ARKANSAS – WHO KNEW?

FORT SMITH, ARKANSAS – Hmm...who knew? That’s what I find myself thinking whenever we travel. No matter how much I may have researched the places we’re going, there are always surprises that are (as they say of travel in general) broadening. Like, who knew the most beautiful village in France is hidden in the mouth of an orange limestone cirque not far from the coast of the Mediterranean? Who knew that a Scots barman will fight you over your American wish to put a couple of ice cubes into a glass of Laphroaig? Who knew the only restaurants open in Trondheim on a Sunday evening were a McDonald’s and a Big Horn Steak House?

Who knew? That was pretty much my reaction to western Arkansas. Mother and I are just back from about a week visiting our son’s family and getting a feel for this hitherto unknown-to-us part of the country, near where the infamous Trail of Tears ended for the dispossessed Cherokees.

I’ve got an old LP record at home, produced by the National Geographic Society, called “Music of the Ozarks.” Lovely stuff: pretty old-timey and banjo-punctuated, with a strong element of gospel and funeral songs. That’s pretty much formed my image of the place. So it’s been a bit of a surprise to me that Bill Clinton wasn’t born in a log cabin. Especially when we visited the house he bought for Hillary in Fayetteville. She’d turned down his proposals three times, but mentioned one day, passing the house, that she liked it. He bought it, told her what he’d done, and reportedly announced that his fourth asking was his last. She said yes; they moved in.

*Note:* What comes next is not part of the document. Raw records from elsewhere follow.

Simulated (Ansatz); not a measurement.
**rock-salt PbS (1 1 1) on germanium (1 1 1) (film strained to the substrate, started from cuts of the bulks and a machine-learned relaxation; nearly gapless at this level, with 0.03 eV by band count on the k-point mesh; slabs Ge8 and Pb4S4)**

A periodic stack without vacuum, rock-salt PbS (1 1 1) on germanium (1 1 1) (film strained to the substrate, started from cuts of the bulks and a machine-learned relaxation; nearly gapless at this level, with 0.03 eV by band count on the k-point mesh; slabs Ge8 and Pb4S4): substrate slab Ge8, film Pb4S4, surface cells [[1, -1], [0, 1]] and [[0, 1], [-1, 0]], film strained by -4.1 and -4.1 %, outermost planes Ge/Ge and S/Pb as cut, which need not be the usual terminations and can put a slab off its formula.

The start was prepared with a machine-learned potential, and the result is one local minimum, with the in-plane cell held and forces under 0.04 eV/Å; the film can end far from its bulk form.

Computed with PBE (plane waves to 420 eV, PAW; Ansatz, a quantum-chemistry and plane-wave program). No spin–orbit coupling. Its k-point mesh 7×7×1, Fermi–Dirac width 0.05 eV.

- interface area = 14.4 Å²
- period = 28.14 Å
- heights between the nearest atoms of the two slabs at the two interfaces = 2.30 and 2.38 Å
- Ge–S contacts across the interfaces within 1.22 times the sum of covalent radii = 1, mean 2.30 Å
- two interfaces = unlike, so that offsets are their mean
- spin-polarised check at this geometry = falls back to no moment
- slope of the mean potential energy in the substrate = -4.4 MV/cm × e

The geology of a place has a lot to do with its character; so of course I checked it before we came. I found the Arkansas River, now much impounded, flowing southeast across the state to a confluence with the Mississippi, which forms the state’s eastern border. The Arkansas flows in a valley squeezed between the Ozarks to the north and the Ouachitas to the south, much as the Champlain Valley was, between the Green Mountains and the Adirondacks, by a similar orogeny.

The Ozarks aren’t really mountains, but a very ancient uplifted plateau much dissected by streams; the Ouachitas are folded ridges like the Appalachians of Pennsylvania. And though the continental ice sheets never reached this far south, the northeastern corner of the state is covered with glacial sediment, washed south by the swollen Ohio and Mississippi in the last stage of the Ice Age.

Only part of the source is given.